SparK for semantic segmentation

keyu-tian / SparK

[ICLR'23 Spotlight🔥] The first successful BERT/MAE-style pretraining on any convolutional network; Pytorch impl. of "Designing BERT for Convolutional Networks: Sparse and Hierarchical Masked Modeling"

https://arxiv.org/abs/2301.03580

MIT License

1.41k stars 82 forks source link

SparK for semantic segmentation #71

Closed simonebonato closed 4 months ago

simonebonato commented 7 months ago

Hi and thanks for the amazing work :)

I would like to pre-train some models, among which a MaskRCNN with ResNet50-FPN backbone and a U-Net (and some variations), and I was wondering, can SparK be used also for the U-Net encoder, even if the task is not instance segmentation but semantic segmentation? Does it still make sense to try?

Thanks :)

keyu-tian commented 7 months ago

@simonebonato thank you.

I'm not an expert in semantic segmentation, but from what I know of some self-supervised papers, some will add a non-pre-trained UperNet head after a pre-trained backbone and then fine-tune them for semantic segmentation. Perhaps you could try to fine-tune our pre-trained ConvNeXt with https://github.com/facebookresearch/ConvNeXt/tree/main/semantic_segmentation.

For your idea, I believe it makes sense to pre-train a U-Net encoder. I also think it might be better if the whole UNet (including the decoder) is pre-trained together by SparK, but it'll require more efforts in implementation.
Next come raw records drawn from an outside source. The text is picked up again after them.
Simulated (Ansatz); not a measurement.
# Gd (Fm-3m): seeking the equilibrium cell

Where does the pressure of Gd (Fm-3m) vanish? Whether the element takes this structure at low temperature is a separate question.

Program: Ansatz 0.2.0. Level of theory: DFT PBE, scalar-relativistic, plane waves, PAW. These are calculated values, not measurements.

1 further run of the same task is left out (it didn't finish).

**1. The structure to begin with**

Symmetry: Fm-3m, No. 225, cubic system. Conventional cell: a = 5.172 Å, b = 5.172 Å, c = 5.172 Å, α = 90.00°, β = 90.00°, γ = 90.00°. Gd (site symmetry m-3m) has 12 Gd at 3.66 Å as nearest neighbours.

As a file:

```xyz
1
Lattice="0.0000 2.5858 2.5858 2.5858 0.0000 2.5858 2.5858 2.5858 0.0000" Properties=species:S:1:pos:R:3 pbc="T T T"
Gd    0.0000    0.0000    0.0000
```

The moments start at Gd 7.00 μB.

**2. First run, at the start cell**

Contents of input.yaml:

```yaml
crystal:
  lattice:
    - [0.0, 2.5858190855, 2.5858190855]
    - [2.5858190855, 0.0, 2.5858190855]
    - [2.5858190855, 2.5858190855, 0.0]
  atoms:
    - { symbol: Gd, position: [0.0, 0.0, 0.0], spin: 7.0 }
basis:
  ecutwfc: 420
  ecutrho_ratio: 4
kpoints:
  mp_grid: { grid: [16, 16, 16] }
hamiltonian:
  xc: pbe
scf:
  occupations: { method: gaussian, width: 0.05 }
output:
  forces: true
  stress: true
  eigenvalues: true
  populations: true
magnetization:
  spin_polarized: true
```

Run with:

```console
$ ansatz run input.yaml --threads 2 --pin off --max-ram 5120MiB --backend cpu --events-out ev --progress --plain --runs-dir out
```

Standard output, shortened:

simonebonato commented 7 months ago

Ok then I can either try to take one of the pretrained ConvNeXt you provided, add a UperNet head and then finetune the entire thing, or I can try to use SparK directly on a a whole U-Net (encoder+decoder)?

I can try to do both and I will let you know in case I get something good :)

keyu-tian commented 7 months ago

Yeah they're two possible ways. Good luck with your experiments!